Racing enthusiasts outside of New England are unlikely to recognize Figueroa's name, and his “career statistics” posted on Equibase (846 wins) only go back as far as 1976, thus omitting the bulk of his training career, which dates to 1949.
But anyone who ever attended the old Massachusetts fairs circuit, which in its heyday was comprised of summertime stops at Marshfield, Weymouth, Brockton, Middleboro, Topsfield, Northampton, Great Barrington, and Berkshire Downs, knew the larger-than-life Figueroa well.
With his wide Panama hat, blindingly loud Hawaiian shirts, starched white pants, pencil-thin moustache, and dark, oversized sunglasses, Figueroa was easily recognizable as the unabashedly self-aggrandizing seeker of all forms of “fame and glory”–even if his notion of those attributes was rooted in long losing streaks or a “run 'em often” training mindset that might not pass muster in today's more welfare-centric era.

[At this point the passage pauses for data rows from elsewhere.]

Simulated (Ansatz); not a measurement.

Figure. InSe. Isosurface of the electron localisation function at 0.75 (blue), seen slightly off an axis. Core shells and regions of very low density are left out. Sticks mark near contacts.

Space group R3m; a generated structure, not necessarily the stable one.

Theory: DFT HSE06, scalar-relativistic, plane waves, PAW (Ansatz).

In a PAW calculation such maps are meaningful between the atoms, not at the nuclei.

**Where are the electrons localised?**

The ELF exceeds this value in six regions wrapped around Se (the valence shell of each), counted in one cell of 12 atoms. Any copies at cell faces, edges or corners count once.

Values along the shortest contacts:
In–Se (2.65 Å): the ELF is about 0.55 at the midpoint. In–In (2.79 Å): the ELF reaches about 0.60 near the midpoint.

Figueroa's reign as the King of the Fairs (he coined the title himself and had large signs affixed to his barns to let everybody know) dates to at least 1963, when he purchased a no-hope horse named Shannon's Hope for $70 because he knew the animal would otherwise meet an untimely demise (or so the story goes).
Shannon's Hope went right out and won five races over the span of six racing dates on the fairs circuit in Massachusetts. Midway through the much-ballyhooed winning streak, the state animal welfare agency sent a representative to check on the well-being of the horse.
Shannon's Hope was sound, The King insisted, and to bolster his argument, he pointed out that history was on his side: Paul Revere, the Revolutionary War patriot, once rode a horse across the state with 200 pounds on his back to warn everyone that the British were coming, and Massachusetts made a hero out of him. Figueroa insisted that a statue should also be erected in his own likeness on the State House lawn because he had saved the life of Shannon's Hope, and, unlike Revere, only ran the horse on an even dirt strip with a light jockey on his back.
“That was Carlos,” said former Boston Globe reporter Michael Blowen, who was inspired to found the Old Friends retirement farm in Kentucky after volunteering, on a whim, to groom and hotwalk horses for Figueroa at Suffolk Downs in the 1990s. “No matter how upset you might be with him, no matter how much he frustrated you, no matter how much you thought he was crazy, his sense of humor and his joie de vivre were totally distinctive.”
Blowen continued, “Personally, I'm just very grateful, because if it wasn't for Carlos, we wouldn't have all these horses here at Old Friends, because he taught me everything. Just hanging around with him and being able to see horse racing from that end of the spectrum was completely invaluable. He was one of the brightest, funniest people I've ever met, and under other circumstances he might have been in the Hall of Fame. But those circumstances never showed themselves.”
“I talked to him a few days ago,” Blowen recounted, “and he said, 'I think this is the end of the road.' So he was fully aware of his circumstances.”
A native of San Juan, Puerto Rico, Figueroa first worked on the backstretches of New York tracks before shifting both his horse business and home to New England in the 1950s. Many of his Thoroughbreds raced in the brown-and-yellow striped silks of his wife, Pearl, who survives him.
For anyone who knew Figueroa at Rockingham Park and Suffolk Downs, the two main tracks at which he was stabled for decades, conversations with “King Carlos” often involved being shouted at in heavily accented English while trying to avoid his wildly gesticulating arms. He was forever phoning the Suffolk press box with good-natured demands for publicity and press coverage, and Figueroa liked to regale anyone who would listen with outlandish, difficult-to-document claims, like the time he allegedly singled all the winners in the very first Pick Six in the country when Rockingham offered the bet in the 1960s.
His annual win totals ranged from three to 40 in the 1970s and 1980s, but in the 1990s Figueroa began winning races in bunches and attracted several new clients, including the controversial horse owner Michael Gill. The New England Turf Writers Association honored Figueroa in 1994 with a lifetime achievement award, and around that time he occasionally started horses at Saratoga Race Course, which he immensely enjoyed even though his runners were hopelessly outclassed. Also during that decade, Figueroa mounted an unsuccessful bid for election to the New Hampshire House of Representatives, based on a platform that consisted entirely of legalizing a racino at Rockingham.
By the turn of the 21st century, Figueroa's on-track fortunes regressed to their previous means. His health began to decline, and his stable would be defunct by 2010.
In 2001, when Figueroa was in the midst of a 146-race losing streak that he claimed was a record, King Carlos embraced the notoriety, telling ESPN.com's Bill Finley, “This is a record that nobody will ever break. I've got lots of records for winning and now I got one for losing. To me, horse racing is a game. You win, you lose. I'm on a losing streak. As long as I'm alive, I'm happy.”